Taking Account Of The Counter

, , , , | Right | December 23, 2018

(I work at a Make-Your-Own-Stuffed-Animal chain store. It’s two days before Christmas and it’s extremely busy. I am cashing out this woman who has put a bunch of things from her hands onto the counter. I put her son’s stuffed animal in a large paper bag, because the animal is fairly large, and nudge it closer to her because the counter is pretty long and the bag is tall. I don’t realize me nudging the big bag knocks off something she had placed on the counter.)

Me: *handing Customer her change* “Thank you and have a great day!”

Customer: *nearly snatches my fingers off while grabbing her change* “Give me my stuff!”

Me: “Uh?”

(The customer begins to angrily pick up the bag I knocked over and inspect it. The object inside has broken.)

Customer: “You knocked this off the counter with your bag!”

Me: *getting anxious* “I’m sorry, ma’am; I didn’t see it on the counter.”

Customer: “This was the last one, so now I’m out money on this!”

Me: *apologizes as she storms out angrily*

Manager: *ringing next to me* “Don’t worry about it.”

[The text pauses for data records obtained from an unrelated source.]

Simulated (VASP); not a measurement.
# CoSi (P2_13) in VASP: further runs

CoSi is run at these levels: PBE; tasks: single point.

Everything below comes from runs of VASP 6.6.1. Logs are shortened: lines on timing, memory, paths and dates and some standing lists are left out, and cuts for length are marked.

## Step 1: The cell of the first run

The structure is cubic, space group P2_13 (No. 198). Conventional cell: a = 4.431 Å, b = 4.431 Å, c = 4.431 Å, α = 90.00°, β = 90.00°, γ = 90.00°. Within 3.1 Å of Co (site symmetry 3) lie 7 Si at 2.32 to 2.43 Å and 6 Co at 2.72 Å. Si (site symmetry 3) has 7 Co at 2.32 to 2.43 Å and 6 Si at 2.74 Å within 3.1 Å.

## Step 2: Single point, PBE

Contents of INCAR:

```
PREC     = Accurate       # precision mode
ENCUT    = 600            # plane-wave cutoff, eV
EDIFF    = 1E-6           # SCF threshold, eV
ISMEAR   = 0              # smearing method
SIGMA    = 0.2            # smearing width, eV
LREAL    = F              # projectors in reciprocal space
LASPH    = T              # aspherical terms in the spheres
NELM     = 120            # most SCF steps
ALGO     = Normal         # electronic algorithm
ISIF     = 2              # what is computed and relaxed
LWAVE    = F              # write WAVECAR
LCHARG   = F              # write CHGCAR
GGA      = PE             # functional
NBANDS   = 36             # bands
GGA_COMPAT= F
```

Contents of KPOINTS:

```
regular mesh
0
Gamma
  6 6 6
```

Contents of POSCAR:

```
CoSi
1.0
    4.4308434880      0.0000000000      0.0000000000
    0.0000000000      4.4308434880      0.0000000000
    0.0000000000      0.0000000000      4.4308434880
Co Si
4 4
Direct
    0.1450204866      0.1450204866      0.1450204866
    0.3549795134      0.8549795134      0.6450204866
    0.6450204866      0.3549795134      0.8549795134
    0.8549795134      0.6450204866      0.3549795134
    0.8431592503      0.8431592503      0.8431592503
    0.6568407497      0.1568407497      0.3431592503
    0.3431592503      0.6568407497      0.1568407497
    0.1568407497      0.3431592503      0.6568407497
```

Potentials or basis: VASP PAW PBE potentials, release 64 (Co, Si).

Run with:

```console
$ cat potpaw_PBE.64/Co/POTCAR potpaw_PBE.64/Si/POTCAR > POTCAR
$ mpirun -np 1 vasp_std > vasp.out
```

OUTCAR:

(The customer comes back in not even five minutes later and demands my manager’s attention to get compensation for the broken item, claiming I knocked it over forcefully and on purpose. The manager gives the customer a gift card to the store, and then tells me what happened.)

Manager: “I told her we couldn’t do anything about it, since we don’t sell the item, and you wouldn’t do anything like that maliciously. She acted like she wanted me to go to the back and get money from my own wallet to pay for the item broken that she put on our counter! I gave her a gift card for the value of the item.”